Bio

César Guerra was born in Huancayo, a little city in the Andes of Peru. He studied physics at Pontificia Universidad Católica del Perú (PUCP), and obtained his M.S. in quantum optics and quantum computing. Other fields that caught his attention are particle physics, cosmology, and computer science. While developing a package for doing calculations in quantum physics, he started using Mathematica. Later, two colleagues at PUCP introduced him to NKS. They formed a complex systems research group and have focussed on NKS approaches to understanding nature. At nights, and when time permits some relaxation, he very much enjoys playing the guitar.

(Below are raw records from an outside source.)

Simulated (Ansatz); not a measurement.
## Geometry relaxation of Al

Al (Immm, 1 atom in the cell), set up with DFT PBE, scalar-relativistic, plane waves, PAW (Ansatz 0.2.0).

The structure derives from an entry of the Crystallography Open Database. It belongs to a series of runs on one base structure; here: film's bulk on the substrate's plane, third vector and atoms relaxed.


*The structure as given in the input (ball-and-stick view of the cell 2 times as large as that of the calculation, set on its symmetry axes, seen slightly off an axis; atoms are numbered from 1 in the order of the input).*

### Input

Project: Sequential Substitution Systems That Perform Some Simple Calculations

Sequential substitution systems that perform some simple calculations are investigated. To this aim, the input for a certain calculation is encoded as a string of characters, then transformation rules are applied sequentially until evolution of the system reaches a fixed point. At this point, the output should be decoded from the evolved string. The NKS approach is followed by doing exhaustive searches over a subspace of the infinite possible transformation rules that can be applied to the input string. The main results of these experiments are the discovery of transformation rules that perform simple adding and subtraction in unary coding. What searches have shown us is that there are in fact several ways in which they can be performed. They have also shown that the unary encoding is not a good choice for other types of calculations, such as multiplication or finding primes. Possible directions are to look for rules of greater length and colors, and to envisage other ways to encode and decode the input and output, respectively.

Favorite Four-Color, Nearest-Neighbor, Totalistic Rule

Rule chosen: 32042

Although I didn’t try all four-color totalistic cellular automata (too many rules), I found several ones that are interesting. One of them is rule number 32042. It’s quite funny how in a background of little, white, randomly distributed strings, several simple geometric figures like rhombuses live, and how inside each rhombus, evolution stops its complexity and decides to go periodically.